Repository to replicate the ROUGE scores from See et al. (2017).
We find that the reported scores correspond to those produced by the python re-implementation py-rouge, instead of those by produced by the official Rouge 155 Perl wrapper pyrouge.
The evaluate.py script accepts a 'hypothesis' folder and a 'reference' folder. The ROUGE scores computed with py-rouge and pyrouge respectively are then computed and printed to standard out.
The test_output folder, contains the test outputs from See et al. (2017), that can be downloaded from the README.md of the official repository.
pip install py-rouge pyrouge
Ensure Perl XML library is installed:
On Arch Linux: sudo pacman -S perl-xml-xpath
On Ubuntu: sudo apt-get install libxml-parser-perl
ROUGE 155 install tips/debugging:
https://stackoverflow.com/questions/47045436/how-to-install-the-python-package-pyrouge-on-microsoft-windows
Note that pyrouge evaluates ~4x as slow as py-rouge, so some patience is required.
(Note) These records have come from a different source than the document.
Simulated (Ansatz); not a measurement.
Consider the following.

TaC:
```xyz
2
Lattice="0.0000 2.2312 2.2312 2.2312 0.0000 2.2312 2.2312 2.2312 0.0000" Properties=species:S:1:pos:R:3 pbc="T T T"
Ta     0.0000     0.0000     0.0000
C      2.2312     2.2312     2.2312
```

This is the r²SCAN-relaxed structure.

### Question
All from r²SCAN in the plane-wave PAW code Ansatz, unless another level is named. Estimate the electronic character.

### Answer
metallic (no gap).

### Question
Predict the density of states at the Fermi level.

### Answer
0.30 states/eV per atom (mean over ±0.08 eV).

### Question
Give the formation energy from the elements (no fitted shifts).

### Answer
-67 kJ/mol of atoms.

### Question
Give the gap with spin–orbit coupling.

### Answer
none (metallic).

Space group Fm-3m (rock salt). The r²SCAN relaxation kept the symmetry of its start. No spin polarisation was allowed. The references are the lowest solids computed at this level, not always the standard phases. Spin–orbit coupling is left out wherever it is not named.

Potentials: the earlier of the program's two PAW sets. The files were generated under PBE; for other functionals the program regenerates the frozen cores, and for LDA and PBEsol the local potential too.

# Evaluate Pointer Generator
$> python evaluate.py test_output/pointer-gen test_output/reference
Python (py-rouge) scores:
ROUGE-1 (F1): 36.43
ROUGE-2 (F1): 15.66
ROUGE-L (F1): 33.42
Perl (pyrouge) scores:
ROUGE-1 (F1): 36.16
ROUGE-2 (F1): 15.61
ROUGE-L (F1): 33.21
# Evaluate Pointer Generator + Coverage
$> python evaluate.py test_output/pointer-gen-cov test_output/reference
Python (py-rouge) scores:
ROUGE-1 (F1): 39.53
ROUGE-2 (F1): 17.28
ROUGE-L (F1): 36.38
Perl (pyrouge) scores:
ROUGE-1 (F1): 39.24
ROUGE-2 (F1): 17.22
ROUGE-L (F1): 36.15